Author: Rob K. Blake | Date: December 15, 2007 | Filed In: Mortgages

The best mortgage is never found by collecting a handful of Good Faith Estimates or by calling around getting mortgage rate quotes. Yet this is THE shopping method for most.

If you define the best mortgage as the loan having the best mortgage rate, the lowest costs, and the one that fits your financial circumstances in both the short and long term…then standard comparison shopping methods will not work.

Why?

For one, loan officers are not interested in giving you an accurate mortgage quote either verbal or with Good Faith Estimates. That’s the first thing you need to know about what I call “The Call Around Method” of mortgage shopping.

It’s absolutely the silliest shopping method and yet, the widest used, even by otherwise seemingly intelligent people.

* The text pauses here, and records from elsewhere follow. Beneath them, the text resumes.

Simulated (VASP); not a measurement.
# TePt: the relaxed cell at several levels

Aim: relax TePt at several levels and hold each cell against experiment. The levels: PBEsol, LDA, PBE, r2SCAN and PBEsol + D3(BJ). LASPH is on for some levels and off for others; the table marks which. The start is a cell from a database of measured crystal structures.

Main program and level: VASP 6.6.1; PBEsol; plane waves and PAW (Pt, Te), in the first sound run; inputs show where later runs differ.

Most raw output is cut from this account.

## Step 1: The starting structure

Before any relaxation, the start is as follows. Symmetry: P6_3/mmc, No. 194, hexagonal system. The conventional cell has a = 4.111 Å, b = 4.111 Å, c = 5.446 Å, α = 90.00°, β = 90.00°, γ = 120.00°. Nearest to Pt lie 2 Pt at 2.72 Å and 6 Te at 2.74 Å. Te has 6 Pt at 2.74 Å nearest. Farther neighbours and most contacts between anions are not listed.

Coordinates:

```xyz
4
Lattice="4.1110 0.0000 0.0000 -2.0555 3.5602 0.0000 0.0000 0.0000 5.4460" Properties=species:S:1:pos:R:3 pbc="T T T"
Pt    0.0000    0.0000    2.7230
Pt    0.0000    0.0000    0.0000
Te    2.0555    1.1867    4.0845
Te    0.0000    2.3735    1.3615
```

See, loan officers know you haven’t a clue about the “real” mortgage rate because that is difficult data for a consumer to obtain and it’s not in their best interest to give you the best mortgage rate. The higher the rate the more money they make.

So they are free to lie…and lie they do. They know low mortgage rate quotes and urgency built into rate changes (”Better get in here and lock before rates jump”) is all they need to create a lot of loan application appointments. They know the best mortgage providers have great reputations, quote accurate rates, provide the best mortgage experience, but most consumers shop by “low rate and cost estimates”…so they win with the “bait-n-switch” tactic all day…every day.

So, since most loan officers are all about getting the appointment and consumers like believing a lie…the dance continues.

It takes over 17 pieces of information from a consumer for an accurate mortgage rate quote. Loan officers give a mortgage rate quote all the time without asking anywhere near the required number of questions.

Why? Are they all incompetent?

Sure, incompetent like a fox!

Once again, because they have no intention of quoting you an accurate rate…only the rate they feel is low enough to trigger an appointment. This intentional lack of diligence in the initial questioning and low-balling the mortgage quote gets double duty because it also serves as the basis for increasing the rate later in the process…the “bait” has been laid out in the old “bait-n-switch”. They can claim ignorance about one or more of these 17 factors which scapegoats the need to increase the rate once the facts come out. The rate switch comes virtually at closing when it’s unlikely you’ll have time to do anything about it.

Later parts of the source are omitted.